Punch, or the London Charivari, Volume 103, November 19, 1892 eBook

This eBook from the Gutenberg Project consists of approximately 39 pages of information about Punch, or the London Charivari, Volume 103, November 19, 1892.

Punch, or the London Charivari, Volume 103, November 19, 1892 eBook

This eBook from the Gutenberg Project consists of approximately 39 pages of information about Punch, or the London Charivari, Volume 103, November 19, 1892.

TO A MODEL YOUNG LADY.

[It is reported that it is a common custom in Paris, amongst ladies of position, to pay for their dresses by wearing them in public, and letting it be known from whom they obtained them.]

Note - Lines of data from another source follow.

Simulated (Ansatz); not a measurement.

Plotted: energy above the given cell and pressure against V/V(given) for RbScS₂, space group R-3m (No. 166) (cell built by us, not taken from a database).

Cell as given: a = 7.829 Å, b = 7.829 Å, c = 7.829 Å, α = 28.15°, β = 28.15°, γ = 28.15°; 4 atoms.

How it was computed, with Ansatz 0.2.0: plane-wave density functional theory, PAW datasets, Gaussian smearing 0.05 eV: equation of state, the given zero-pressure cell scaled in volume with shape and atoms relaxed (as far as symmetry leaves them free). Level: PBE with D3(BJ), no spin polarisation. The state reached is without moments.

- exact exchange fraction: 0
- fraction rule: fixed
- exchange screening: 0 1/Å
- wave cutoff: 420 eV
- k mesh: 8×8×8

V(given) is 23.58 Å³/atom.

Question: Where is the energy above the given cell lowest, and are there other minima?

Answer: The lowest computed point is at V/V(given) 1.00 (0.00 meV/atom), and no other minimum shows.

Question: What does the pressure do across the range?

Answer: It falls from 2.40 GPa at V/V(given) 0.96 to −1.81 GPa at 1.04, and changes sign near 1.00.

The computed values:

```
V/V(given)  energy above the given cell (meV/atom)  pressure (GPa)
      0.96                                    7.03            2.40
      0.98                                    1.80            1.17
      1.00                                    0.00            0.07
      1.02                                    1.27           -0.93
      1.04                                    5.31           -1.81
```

  My dear, I like your pretty dress,
    It suits your figure to a T.
  I’m free to own that I confess,
    It’s just the kind of dress for me. 
  Yet will you kindly tell me, dear,
    Not merely was the costume made for
  Yourself alone—­but is it clear
    And certain that your dress is paid for?

  Mistake me not.  I do not dread
    That you’ll think fit to run away
  And leave the bill unpaid.  Instead,
    I fear that you will never pay,
  Because no bill will ever come;
    And since when you decide to toddle
  Abroad, you’ll go amidst a hum
  Of praise for Madame’s lovely Model

  Oh! promise me that when I read
    My paper (as I often do),
  I shall not with remorseless speed
    See endless pars in praise of you,
  Or rather of the dress you wore,
    For though, maybe, no harm or hurt is meant,
  Remember, dearest, I implore,
    I won’t be fond of an advertisement!

* * * * *

OUR BOOKING-OFFICE.

Days with Sir Roger de Coverley!” exclaimed the Baron, on seeing the charming little book brought out at this season by Messrs. MACMILLAN.  “Delightful!  Immortal!  Ever fresh!  Welcome, with or without illustration; some of Mr. THOMSON’s would not be missed.”

There is a breezy, frank, boyish air about the “Reminiscences” of our great Baritone, CHARLES SANTLEY, which is as a tonic—­a tonic sol-fa—­to the reader a-weary of the many Reminiscences of these latter days.  SANTLEY, who seems to have made his way by stolid pluck, and without very much luck, may be considered as the musical Mark Tapley, ready to look always on the sunny side.  With a few rare exceptions, he appears to have taken life very easily.

Muchly doth the Baron like Mr. HALL CAINE’s story of Captain Davy’s Honeymoon, only, short as it is, with greater effect it might have been shorter.

The Baron, being in a reading humour, tried The Veiled Hand, by FREDERICK WICKS, a name awkward for anyone unable to manage his “r’s.”  What Fwedewickwicks’ idea of A Veiled Hand is, the Baron has tried to ascertain, but without avail.  Why not a Gloved Hand?  Hands do not wear veils, any more than our old friends, the Hollow Hearts, wear masks.  Hands take “vails,” but “that is another story.”  However, The Veiled Hand induced sleep, so the Baron extinguished both candles and Wicks at the same time, and slumbered.

I have also had time to read An Exquisite Fool, published by OSGOOD.  MCILVAINE & CO., and written by Nobody, Nobody’s name being mentioned as being the author.  It begins well, but it is an old, old tale—­BLANCHE AMORY and the Chevalier, and so forth—­and as Sir Charles Coldstream observed, when he looked down the crater of Mount Vesuvius, “There’s nothing in it.”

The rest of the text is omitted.